For every successful partnership, there will of course be many more that fall by the wayside. Sometimes this is perfectly amicable, but there have been several high profile occasions where the split has been a little more combustible.
Here are just three cases of famous business partnership going dramatically wrong:
Mark Zuckerberg and Eduardo Saverin
Familiar to millions after its depiction in the 2010 film The Social Network, the fallout between these two Facebook founders has become one of the most talked about business break-ups of all time.
The former friends developed the original Facebook during their time at Harvard, and the Hollywood depiction indicates that Saverin was forced out of the company thanks to a betrayal on the part of Zuckerberg.
However, closer inspection suggests that Zuckerberg elected to try and cut Saverin out of the company for a number of fairly valid reasons, including that the latter had allegedly been using Facebook as a free ad platform for his own project.
The pair settled in 2009, with Saverin reducing his stake from over 30% to 5%. Now based in Singapore, he has since stated he harbours no ill feeling towards Zuckerberg.
Steve Jobs and John Sculley
In 1985, a youthful Steve Jobs became embroiled in a business dispute with then-Apple CEO John Sculley over the marketing strategy for the company’s Macintosh Office computer.
Jobs wanted to drop the price of the failing product and focus the company’s advertising attention onto it, away from the Apple 2. Sculley replied that such a strategy was likely to cause the company to lose money, and declared his intention to take the matter to the board.
What followed was one of the most famous oustings in business history, as company co-founder Jobs was forced out by a group of directors who sided with Sculley’s point of view.
Of course, Jobs later returned to Apple and enjoyed great success, while Sculley was fired along the way. At a conference earlier this year, Sculley reflected that more could have been done to facilitate a solution and keep Jobs with the company.
Adi and Rudolf Dassler
This famous sibling rivalry ended up dividing a whole town back in the 1940s, as German brothers Adi and Rudolf Dassler acrimoniously broke up their successful shoe-making business.
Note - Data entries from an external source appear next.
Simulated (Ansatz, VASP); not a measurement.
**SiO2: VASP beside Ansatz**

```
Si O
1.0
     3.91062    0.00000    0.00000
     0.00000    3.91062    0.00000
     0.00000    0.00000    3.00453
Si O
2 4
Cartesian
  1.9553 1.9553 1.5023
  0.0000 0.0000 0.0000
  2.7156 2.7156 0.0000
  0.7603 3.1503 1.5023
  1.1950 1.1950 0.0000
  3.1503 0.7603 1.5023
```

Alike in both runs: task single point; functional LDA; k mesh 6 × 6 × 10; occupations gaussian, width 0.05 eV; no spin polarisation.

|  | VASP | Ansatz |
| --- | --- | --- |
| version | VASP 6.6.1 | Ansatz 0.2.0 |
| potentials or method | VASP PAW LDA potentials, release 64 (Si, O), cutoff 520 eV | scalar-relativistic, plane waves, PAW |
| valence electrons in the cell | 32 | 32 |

Having started manufacturing footwear together in 1924, the pair saw their shoes worn by athletes at the 1928 Amsterdam Olympics. Eight years later, the Berlin Olympics were lit up by American runner Jesse Owens, who competed wearing Dassler trainers.
However, during the Second World War the relationship between the brothers deteriorated dramatically, and there has been much speculation about whether their political leanings were to blame.
Whatever the reason, in 1947 Rudolf walked away and began making shoes on the other side of town, eventually settling on Puma as a company name.
Adi stayed put and continued making trainers under the name Adidas. The two companies fought for marketplace success for many years as they courted the affections of various sports teams and athletes, but in September 2009 the current bosses agreed to call an official end to the feud.
Prepare for the worst
While everyone involved in these disputes eventually achieved their own level of success, not every partnership breakdown will have a happy ending. For this reason, it is important that you make provisions within your partnership agreement in case things go wrong.
Doing so could mean you avoid the levels of acrimony on display in the above cases, and could mean you are able to recover more quickly and move on to your next business idea.